FERGAL MCGRATH, of Druid: "Everyone loved him. He was a very able and strong-willed person, and most amiable and diplomatic. In his work with Druid in the 1980s and Wexford over the past 18 years, he laid out tracks that the rest of us are all following. He's a huge loss on a professional and personal level. He had such a brilliant, analytical mind. He could view any problem immediately and analyse and see the best way forward. He was just fantastic. He'll be a huge loss. I don't know where to start: Wexford, Druid and Garry, and all his family, my heart goes out to them all."

SEAMUS O'GRADY, Druid chairman: "Jerome was an outstandingly professional administrator and leader who dedicated his life to the development and promotion of the arts in Ireland. A devoted family man and a loyal and trusted friend, mentor and adviser to all who knew him personally inside and outside the arts."

PHILIP KING, who was on the Traditional Arts Committee with Hynes: "He was invigorating, imaginative and argumentative . . . Every traditional artist in Ireland should be grateful to him. His input into the work of that committee was hugely significant and important because he drew people together and listened to every side of what was going on. A truly inspirational, powerful and effective man who had great joy and sense of humour in him. He understood arts politics and understood that at the end of day the important thing was a context for creativity, where new can flourish. He died on the job. It makes you think. People give an awful lot. He was a giver, he gave everything he had, and was happy to do it."

Wexford Festival Opera is holding a memorial service for Jerome Hynes at the Church of the Immaculate Conception in Wexford on the afternoon of Oct 16, the Sunday before the festival

The half Ronnie

Sometimes it's best to leave a living legend on the box, in the past, and not try to revisit the magic on stage. The consternation heard on Liveline during the week about Ronnie Corbett's appearance in Dublin (in the Bulmer's Comedy Festival) was mainly about the fact that after he had opened with a few jokes, he handed over the rest of the first half to his unadvertised backing band, who played for more than 50 minutes, leaving just the bulk of the second half for the star. According to Liveline, more than 30 people asked for their money back, but promoter MCD was having none of it, claiming that most of the audience loved the show and that Corbett was besieged by autograph-hunters at the stage door afterwards.

However, when Corbett did come back on stage in the second half, he walked through a thin helping of corny old jokes. He had some presence, and sang a couple of numbers with the band, but he didn't seem comfortable on stage. And surely he could have hired someone to put together some better material? His old partner, Ronnie Barker, was always more of an actor than a comic, but this gig proved that Corbett, too, should avoid live stand-up. All the same, a lot of the audience seemed to enjoy it.

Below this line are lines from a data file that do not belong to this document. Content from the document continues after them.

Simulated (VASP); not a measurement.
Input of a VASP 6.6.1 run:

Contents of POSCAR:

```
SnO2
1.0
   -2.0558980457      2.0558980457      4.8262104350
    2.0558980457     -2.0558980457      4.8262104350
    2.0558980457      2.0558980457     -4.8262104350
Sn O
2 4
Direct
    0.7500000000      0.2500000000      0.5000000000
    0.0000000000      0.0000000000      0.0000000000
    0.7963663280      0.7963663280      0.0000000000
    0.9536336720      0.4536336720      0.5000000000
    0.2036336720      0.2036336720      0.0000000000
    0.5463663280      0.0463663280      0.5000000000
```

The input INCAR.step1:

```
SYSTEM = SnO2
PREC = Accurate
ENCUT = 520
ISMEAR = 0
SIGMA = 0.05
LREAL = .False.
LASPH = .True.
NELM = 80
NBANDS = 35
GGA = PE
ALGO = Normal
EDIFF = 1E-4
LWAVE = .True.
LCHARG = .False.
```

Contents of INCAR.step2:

The second-rate wedding band churning out middle-of-the-road standards - not what you expect when you go to what is billed as a solo comedy show - seemed to be an attempt to beef up a thin offering. But if instead there had been a comedy support act, it would just have shown up the weakness of the star attraction.

Abbey picks McPherson

Playwright and director Conor McPherson this week joined the luminous list of writers-in-association at the Abbey, a patronage scheme that Anglo-Irish Bank has made its own. Abbey director Fiach Mac Conghail described the scheme as "a unique arts patronage" which has "worked extraordinarily well for the Abbey, allowing us to forge relationships with leading Irish writers".

The award means that McPherson, whose work includes such stage plays as Rum and Vodka, The Good Thief, This Lime Tree Bower, St Nicholas, The Weir, Dublin Carol, Port Authority and Shining City, as well as the films I Went Down, Saltwater, and The Actors, bags €11,000 to develop new work.

Three years of co-productions, carte-blanche bursaries for young choreographers, conferences and a visiting writer-in-residence will be the result of a partnership between Cork's Institute for Choreography and Dance (ICD) and other European dance houses, writes Michael Seaver. As a member of Improvement of Dance through European Exchange (IDEE), the Cork dance house is in exalted company, including London's The Place and Paris's Centre National de la Danse. The first year's programme of the €1.5 million project was recently launched.

Through the network, six artists were chosen to produce work in at least two of the houses. Yasmeen Godder, whose Sudden Birds was at Dublin Fringe Festival in 2003, will visit ICD in May 2006 and Irish-based choreographer Rebecca Walters will be the Irish part of a three-way production of Schreibstück, by Thomas Lehmen (another Fringe visitor), also at ICD in April.

Strangely, the concept of a dance house which produces performances, facilitates workshops and offers support to dancers is relatively new. Many of the partners have been in existence for less than five years, so IDEE will not only consolidate international resources but also help to define how dance houses best serve their constituents. This debate will continue on December 2nd-4th at the first IDEE Conference at ICD.

Irish traditional music group Slide has been selected for Music Network's professional development award programme. Described in a review in this newspaper as "a powerhouse quartet of traditional musicians with attitude", the group has been awarded a place on Young Musicwide 2005, Music Network's professional development award scheme for young musicians.

Featuring vocalists and multi- instrumentalists Daire Bracken, Éamonn de Barra, Mick Broderick and Aogán Lynch, Slide join jazz ensemble Organics and New York-based clarinettist Carol McGonnell as recipients of the award.

Since their debut in 2000, Slide have toured from Scandinavia to Italy and from Estonia to Baltimore. Having recorded two acclaimed albums, The Flying Pig and Harmonic Motion, Slide are now working on a third CD. Slide can be heard later this year at Duiske Abbey, Graiguenamanagh, Co Kilkenny (November 30th) and at Siamsa Tíre in Tralee, Co Kerry (December 1st), with further dates to be announced (www.slide.ie).